IOWA CITY, Iowa (AP) -- A prominent Iowa City landlord was ordered to pay $5.6 million in damages Tuesday after jurors blamed him for the 2014 death of a maintenance worker.

A jury ruled that Jeffrey Clark, manager of Apartments Downtown, Inc., was "grossly negligent" in the death of 40-year-old Bronson Ganka, who fell from a ladder while working on one of Clark's properties.

Jurors awarded $7 million in damages to Ganka's widow and three children as part of the verdict, which was issued late Monday. A judge reduced the verdict Tuesday to $5.6 million because jurors assessed that Ganka was 20 percent at fault.

Apartments Downtown has long been the dominant apartment rental company in downtown Iowa City, housing thousands of University of Iowa students. Owned and operated by the Clark family, the company has faced complaints and class-action lawsuits over its treatment of tenants over the years.

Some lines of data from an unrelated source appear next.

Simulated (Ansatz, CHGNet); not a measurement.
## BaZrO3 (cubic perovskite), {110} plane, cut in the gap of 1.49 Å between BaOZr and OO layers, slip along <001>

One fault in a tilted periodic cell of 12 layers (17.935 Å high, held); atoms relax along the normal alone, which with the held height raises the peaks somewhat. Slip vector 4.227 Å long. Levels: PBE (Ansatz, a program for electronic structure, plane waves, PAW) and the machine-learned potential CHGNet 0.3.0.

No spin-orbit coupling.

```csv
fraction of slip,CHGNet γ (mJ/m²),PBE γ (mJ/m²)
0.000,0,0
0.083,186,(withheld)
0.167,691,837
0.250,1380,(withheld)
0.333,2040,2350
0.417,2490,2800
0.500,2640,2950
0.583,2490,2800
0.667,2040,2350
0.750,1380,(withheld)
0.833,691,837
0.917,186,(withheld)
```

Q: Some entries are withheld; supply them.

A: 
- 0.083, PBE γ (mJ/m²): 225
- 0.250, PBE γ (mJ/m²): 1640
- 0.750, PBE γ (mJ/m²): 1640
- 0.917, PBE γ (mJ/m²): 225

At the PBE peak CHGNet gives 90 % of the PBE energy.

Ganka, a handyman and construction worker employed by the company, fell from a ladder in April 2014 while trying to drill a hole above an awning to a downtown Iowa City business. He suffered serious injuries after landing on the sidewalk 12 feet below, went into a coma and died 11 days later.

Ganka had previously used a boom truck that had a basket and safety guardrails to perform similar work. But Clark, his supervisor, told Ganka he couldn't use the truck for the work before his death even though it was available, Ganka's widow alleged in a lawsuit filed in 2016. Her lawyers argued to the jury Clark was negligent because he failed to ensure proper equipment was available, failed to supervise the work and failed to ensure there was fall protections and safety training.

The Iowa Occupational Safety and Health Administration cited Apartments Downtown for serious safety violations after Ganka's death, saying employees hadn't been instructed or trained to avoid hazards, were not wearing hard hats and used ladders on unstable surfaces. The company agreed to correct those violations and pay a $5,250 settlement.

At trial, attorneys for Clark denied that he was negligent and argued that Ganka's own actions caused his death.

But jurors found that Clark was 80 percent at fault and awarded damages for past and future pain and suffering for Ganka's widow and children.

Attorneys for both sides didn't immediately return messages seeking comment Tuesday.